SHIFTING SANDS
Starring Gloria Swanson
VARIETY
August 30, 1918

In "Shifting Sands" with Gloria Swanson, Triangle has a picture of good average, as pictures go, with a plot perhaps a little more original than some, and not more improbable than many. One is called upon nowadays to imagine, believe and take for granted so much on the screen it sometimes becomes difficult to distinguish the abnormal from the dull-as-ditchwater.

Marcia Grey is a struggling artist, and like all such in films has a sick sister and an unpaid rent bill. The rent collector insults her, there is a struggle, and he drops his wallet. Missing it, he calls a policeman, by way of revenge, and returns to the flat where he accuses Marcia of theft. Unable to defend herself, she is tried, convicted and ultimately "does time." Released from prison she joins the Salvation Army and engages in welfare work.

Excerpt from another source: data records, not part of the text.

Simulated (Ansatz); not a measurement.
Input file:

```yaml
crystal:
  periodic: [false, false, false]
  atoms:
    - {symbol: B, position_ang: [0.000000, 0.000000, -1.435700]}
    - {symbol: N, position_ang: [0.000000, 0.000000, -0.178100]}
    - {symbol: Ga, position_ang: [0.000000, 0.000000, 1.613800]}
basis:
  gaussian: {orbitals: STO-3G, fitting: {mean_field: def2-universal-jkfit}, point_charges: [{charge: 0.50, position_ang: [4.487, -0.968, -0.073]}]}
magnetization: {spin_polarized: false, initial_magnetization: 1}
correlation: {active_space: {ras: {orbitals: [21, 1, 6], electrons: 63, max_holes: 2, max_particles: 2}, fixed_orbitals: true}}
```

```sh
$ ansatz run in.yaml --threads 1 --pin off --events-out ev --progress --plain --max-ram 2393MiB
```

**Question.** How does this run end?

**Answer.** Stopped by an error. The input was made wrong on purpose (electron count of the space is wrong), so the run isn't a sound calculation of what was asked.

In due time she meets John Stanford, a wealthy and philanthropic patron whom she had known slightly before, and marries hims. But into her life comes the rent collector, now a German spy of imposing appearance. He takes up his abode with Marcia and her husband to obtain Government secrets from Stanford, who is in the Intelligence Department. Marcia sees no resemblance between this polished gentleman and the lowly collector, although the picture fans can tell at a glance. But when she finally detects him tampering with her husband's safe, he exposes his identity and apparently browbeats her into aiding his schemes. Bringing her to a rendevous of his confederates one night the police enter and put them under arrest. It then appears that Marcia has been working with the Secret Service all the time. So her husband, who was beginning to doubt her, is reassured, and they start all over again.

It does not require extraordinary histrionic gifts to depict the conventional "wronged girl" but Miss Swanson gets all she can out of the part. Joe King as the husband and Harvey Clark as the German spy both do good work. The picture should prove a good average attraction.